Space

Ferocious Impact Strategy May One Day Prevent an Asteroid Apocalypse

Asteroids

The team of LNLL researchers expects the technique called kinetic impact or kinetic-impactor strategy, to divert the asteroid. To oversimplify the technicalities, the technique will make use of the momentum of the spacecraft and momentum provided through the production of impact crater ejecta. The combination of both momenta exceeds the escape velocity of the asteroid.

A lot happened in 2015, but one overarching prediction caused immeasurable anxiety in the hearts of many. Termed “asteroid apocalypse,” some theorists (with no authority outside the expansive realm of hatching conspiracy theories) had opined that an asteroid impact was imminent late last year.

All of that is history, and a comical one at that, seeing that the closest asteroid that could have impacted earth last year was nearly 22 times as far away as the moon.

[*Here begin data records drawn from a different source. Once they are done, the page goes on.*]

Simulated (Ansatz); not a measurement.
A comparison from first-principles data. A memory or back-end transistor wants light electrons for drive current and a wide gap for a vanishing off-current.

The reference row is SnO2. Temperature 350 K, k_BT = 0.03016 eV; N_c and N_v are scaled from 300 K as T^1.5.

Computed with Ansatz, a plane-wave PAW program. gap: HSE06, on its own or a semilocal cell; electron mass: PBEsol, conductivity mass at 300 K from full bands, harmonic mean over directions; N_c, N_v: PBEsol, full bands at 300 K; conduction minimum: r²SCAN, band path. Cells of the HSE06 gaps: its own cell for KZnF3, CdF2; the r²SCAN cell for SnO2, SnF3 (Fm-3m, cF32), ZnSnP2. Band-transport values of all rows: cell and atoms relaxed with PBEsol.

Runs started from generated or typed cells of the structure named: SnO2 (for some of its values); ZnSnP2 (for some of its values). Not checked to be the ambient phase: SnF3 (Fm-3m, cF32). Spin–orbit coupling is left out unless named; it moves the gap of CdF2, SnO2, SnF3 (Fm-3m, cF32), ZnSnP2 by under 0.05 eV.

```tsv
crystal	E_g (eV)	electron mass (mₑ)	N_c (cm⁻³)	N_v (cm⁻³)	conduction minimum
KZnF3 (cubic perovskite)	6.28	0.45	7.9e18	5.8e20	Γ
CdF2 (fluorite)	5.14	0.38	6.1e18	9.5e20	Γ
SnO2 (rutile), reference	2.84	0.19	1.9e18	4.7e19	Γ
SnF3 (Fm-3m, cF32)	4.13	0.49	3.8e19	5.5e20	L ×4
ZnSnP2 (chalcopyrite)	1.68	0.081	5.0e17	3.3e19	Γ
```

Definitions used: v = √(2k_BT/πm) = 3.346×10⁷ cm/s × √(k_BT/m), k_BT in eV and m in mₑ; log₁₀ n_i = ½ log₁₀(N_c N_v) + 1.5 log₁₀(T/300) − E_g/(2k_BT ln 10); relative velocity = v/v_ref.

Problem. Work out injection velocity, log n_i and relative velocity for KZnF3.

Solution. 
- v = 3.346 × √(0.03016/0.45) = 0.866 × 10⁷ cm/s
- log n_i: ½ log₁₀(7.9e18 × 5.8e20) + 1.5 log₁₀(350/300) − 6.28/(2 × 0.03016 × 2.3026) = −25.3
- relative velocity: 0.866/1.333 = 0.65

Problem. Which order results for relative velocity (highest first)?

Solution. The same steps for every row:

However, the take home point was that NASA constantly monitors space for any asteroids that might be on course to impact earth. Such asteroids have a fancy name—“Potentially Hazardous Asteroids” (PHAs), and last year, only three PHAs were identified to make a possible impact in the next millennia.

You can place a verdict on what you think the odds are, but scientists are taking no chances to ensure an asteroid apocalypse never has to happen. The new approach devised by researchers at the Lawrence Livermore National Laboratory (LNLL) involves crashing a high-speed spacecraft into an asteroid headed for a collision with Earth.

For a long time, the researchers have studied the effects of the technique at LNLL by carrying out 3D simulations of the process. From research findings, it is known that certain asteroid properties would affect asteroid deflection if the technique were used. These properties include porosity, shape, strength, and rotation.

The fact that these properties may not be well constrained before an actual deflection mission is given the green light, places a substantial level of variability on the deflection outcome.

Regardless, the team identified valid patterns after simulating a range of initial conditions for target asteroids. For example, the scientists linked greater target strength to decreased momentum impulse, and added porosity of an asteroid of constant size to more effective deflections.

From their findings, the researchers are positive that the kinetic-impact strategy is one of the most mature technologies to employ if deflecting a hazardous asteroid becomes a priority. Its suitability also grows inspiringly when warning time is known well in advance and when the asteroid is not too large.

Furthermore, the study emphasizes the need of asteroid characterization research, which is crucial to constrain the different types of conditions that could be encountered at potential deflection targets. The study is published in the journal Icarus.